Earned income credit 'helps tremendously'

BY MARY-BETH McLAUGHLIN
BLADE BUSINESS WRITER

Tax preparer Richard Brown has seen first hand the benefits of the earned income tax credit offered to lower-income workers.

A city of Toledo auditor who runs Brown's Tax Service at night and on weekends, he said the credit "helps tremendously" those taxpayers who may be single and trying to raise children on their own.

"It's based on how many kids you have. Your tax refund could go from $500 to $1,000 to $3,000 to $4,000," he said. "It's real beneficial for those who are struggling."

The credit was created in 1975 in part to offset the burden of Social Security taxes and as a work incentive. The amount of the credit varies but it is generally determined by income and family size.

Recipients of the credit for 2004 received more than $39 billion in tax relief, but the Internal Revenue Service said it still has trouble convincing taxpayers to take the help.

"We know there are people out there who let the fear of filling out a tax form interfere with possibly getting earned income tax credit money they are entitled to," said agency spokesman Chris Kerns.

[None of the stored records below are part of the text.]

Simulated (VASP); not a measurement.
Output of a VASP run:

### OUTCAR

"Many people without children also qualify for smaller amounts of the earned income credit."

To be eligible for the credit, someone's adjusted gross income last year could not have exceeded the following amounts:

  • $35,263 ($37,263 if married filing jointly) with two or more qualifying children.

  • $31,030 ($33,030 if married filing jointly) with one qualifying child;

  • $11,750 ($13,750 if married filing jointly) with no qualifying children.

    For 2005, the maximum credit amounts are $4,400 for two or more children, $2,662 for one child, and $399 for no children.

    If a child is claimed, he or she must have lived with the taxpayer in the United States for more than half of 2005 and must be the taxpayer's son, daughter, stepchild, foster child, brother, sister, stepbrother, stepsister, or a descendant of any of them.

    The child must have been under age 19 at the end of 2005, or a full-time student under age 24, or any age if permanently and totally disabled during 2005.

    The IRS said people can mistakenly claim the complex tax credit, so it has set up Internet sites for tax preparers that allow them to quickly determine a client's eligibility.

    Experts are again warning recipients of the earned income tax credit about the pitfalls of "rapid refund" or "refund anticipation loans" that promise to deliver the money right away.

    About one out of every three recipients gets a refund anticipation loan, the Consumer Federation of America reports, with fees for such loans ranging from $29 to $120. The effective annual interest rate ranges from about 40 percent to 700 percent, depending on the size of the refund.

    Despite such potential problems, applying for the credit is beneficial to many families, said Monica Taylor, a tax preparer in the Toledo area for Jackson Hewitt Tax Service.

    "For many of them, it's the only way they can get a tax return," she said.

    "Some of them make $5,000 for the year, but if they have a child, they would be able to get $2,000 back with the earned income tax credit."